There are certain topics which I am extremely hesitant to touch upon, politics being one of them. Not only do I feel no desire to delve into it in this column, but when I do, I always feel like the Bernard Shaw quote where he says that you shouldn’t ever wrestle with a pig because you’ll both get dirty but only the pig will enjoy it.

Many in our fair land tend to spend the first five minutes gauging which political camp they think you fall within and then, based on that presupposition, they will elect whether to hear you out or not or just repeat their own broken record of manifestos from behind a three-course thick wall of prejudice.

Growth is minimal, mud coverage maximal and I literally have no water of care left to wash it all away with. What I’m trying to say is what is going to follow this long-winded, tiring introduction has absolutely nothing to do with politics. And when I say nothing, I truly do mean nothing at all.

The last couple of weeks have brought with them a flurry of allegations against the Leader of the Opposition, and while I am not here to go into the merits of their veracity, there is something that I want to tackle which surfaced when the allegations were made public: the culture of expected silence surrounding domestic violence.
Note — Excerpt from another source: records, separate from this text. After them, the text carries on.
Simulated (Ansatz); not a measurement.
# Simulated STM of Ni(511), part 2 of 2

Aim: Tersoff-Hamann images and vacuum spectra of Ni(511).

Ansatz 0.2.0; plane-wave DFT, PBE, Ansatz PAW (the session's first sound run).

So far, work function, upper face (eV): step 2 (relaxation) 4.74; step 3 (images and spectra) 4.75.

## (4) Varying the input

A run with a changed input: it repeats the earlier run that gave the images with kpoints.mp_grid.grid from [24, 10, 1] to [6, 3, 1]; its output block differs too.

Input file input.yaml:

When you exert yourself physically on another person, male or female, you do not only destroy them physically but mentally too

We all have loud familial disputes; we are nothing if not a volatile people prone to big hand gestures and even bigger swear words, but what I cannot and will not allow is for this code of omertà to be applied to domestic abuse.

When you exert yourself physically on another person, male or female, you do not only destroy them physically but mentally too. You destroy their self-confidence, you breed a culture of fear and anxiety, you wound their very core. It should go without saying that such things should be publically condemned, yet if the comments sections on our online news portals are to be believed, many people are more than happy to look the other way and pretend that they haven’t heard the blood-curdling screams of their next-door neighbour, while publicly maintaining that ‘what happens in the family stays in the family’.

What they fail to recognise is that by washing their hands of the knowledge of violence, they are implicitly taking part in the degradation and pain of the wounded party. No one ever thinks that it wasn’t Pontius Pilate that condemned Jesus to death just because he didn’t sentence him himself.

In 2018 alone, there were 886 cases of domestic violence reported, which translated into around four reports to the police being made each day. These are the numbers which were actually reported; heaven knows how many are crying silently behind locked doors, unable or afraid to confide their pain and oftentimes shame to their nearest and dearest and to the competent authorities.

We cannot continue to allow this. If someone is a victim of domestic violence they should be able to feel like they have society’s love, empathy and protection; there is simply no excuse for us to continue to enable this culture of pain, secrecy and shame. No one is anyone else’s property. No one needs to be controlled or be “put in their place” and absolutely no one should be excusing such behaviour or telling people to go back home and make up with their abuser in the bedroom (something I have actually heard being said to a victim of domestic violence).

When one of us is wounded, we are all wounded and when you make someone’s daughter, sister or mother feel like she doesn’t have the right to speak out about her pain, you continue to enable the abuser’s abuse. We can do so, so much better than this.